Machine learning applications require powerful and scalable computing systems that can sustain the high computation complexity of these applications. Companies that are working on the domain of machine learning have to allocate a significant amount of their budget for the OpEx of machine learning applications whether this is done on cloud or on-prem.
Typical machine learning application (especially when auto ML is used) can scale to as much as 30 nodes or higher (servers) to provide useful results, increasing significantly the TCO. For example, Auto ML automate many data analysis and modeling processes by trying to find the optimum configuration. In order to achieve this it has to perform several test cases using machine learning applications consuming hume amounts of resources it terms of time and cost.
However, cloud providers (like AWS, Alibaba and Nimbix) have started deploying new platforms that can be used to speedup and reduce the OpEx of these applications. Programmable hardware accelerators, like FPGAs, can provide much higher throughput compared to CPUs and GPUs and at the same time help reduce the OpEx of computational intensive applications.
In this use case we show an example on how a company can save over $200K by utilizing hardware accelerators in the cloud or on-prem.
Use case: Training on logistic regression on 30 nodes
One of the most widely used applications in the domain of machine learning is logistic regression. Logistic Regression is used for building predictive models for many complex pattern-matching and classification problems. It is used widely in such diverse areas as bioinformatics, finance and data analytics. In this case, we evaluate the total OpEx for training a large dataset on 30 nodes. We evaluate the performance and the cost on the large MNIST dataset (however any other dataset can be applied).
If a company is using a cluster of 30 nodes for the machine learning training, the total cost on a yearly basis is around $302,220 (assuming a cluster of r5d.4x on aws that costs $1.15/hour and assuming 24/7 operation.)
R5d.4x cost: $1.15*24*365*30 = $302,220
However, if the same company utilize the new f1 instances on AWS, it can speedup significantly the training of the models and at the same time to reduce significantly the OpEX. The accelerated ML suite from InAccel that is tailored made for the f1 instances on aws can achieve up to 15x speedup compared to r5d.4x for the training of logistic regression. That means that the company can either select to run their applications 15x faster using the same number of nodes or it can reduce the number of nodes to only 2 nodes. The figure below shows that total OpEx savings using the hardware accelerators (f1) on aws.
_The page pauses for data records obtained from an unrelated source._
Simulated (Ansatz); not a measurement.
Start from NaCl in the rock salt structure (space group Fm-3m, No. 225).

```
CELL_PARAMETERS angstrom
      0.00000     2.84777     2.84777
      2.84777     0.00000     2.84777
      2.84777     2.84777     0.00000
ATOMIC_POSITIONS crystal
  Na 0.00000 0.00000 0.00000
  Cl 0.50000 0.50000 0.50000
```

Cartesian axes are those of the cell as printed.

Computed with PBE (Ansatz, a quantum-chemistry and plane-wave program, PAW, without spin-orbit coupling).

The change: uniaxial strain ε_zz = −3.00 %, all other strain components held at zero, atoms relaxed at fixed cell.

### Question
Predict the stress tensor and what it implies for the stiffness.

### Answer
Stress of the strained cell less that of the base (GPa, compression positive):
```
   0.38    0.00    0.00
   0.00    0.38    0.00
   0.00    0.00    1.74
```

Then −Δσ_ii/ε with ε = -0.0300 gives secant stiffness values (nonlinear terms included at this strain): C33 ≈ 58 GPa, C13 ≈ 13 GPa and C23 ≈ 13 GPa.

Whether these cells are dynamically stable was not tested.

f1.4x cost: $3.3*24*365*2 = $57,816
The cost of the ML accelerators is $1.15/hour. So the total cost of the license of the accelerators would be $20k/year for 2 nodes.
To use the hardware accelerators, in the past you had to change your application in order to make sure that the processor will offload the most computational intensive algorithms in the hardware accelerators. However, using InAccel’s libraries, the user does not have to change a single line of code. ML applications, e.g. based on Apache Spark, can run seamlessly without changing their code at all and just by pulling InAccel’s docker-based FPGA resource manager. Even taking into account the license fees for the FPGA resource manager (1k/year/node) the company can save over $200k in total.
The most important advantage however, as that the most valuable resource of the company (the ML engineers and the data engineers) will be able to perform much faster their tasks and get much faster their results which means additional savings in terms of personnel cost.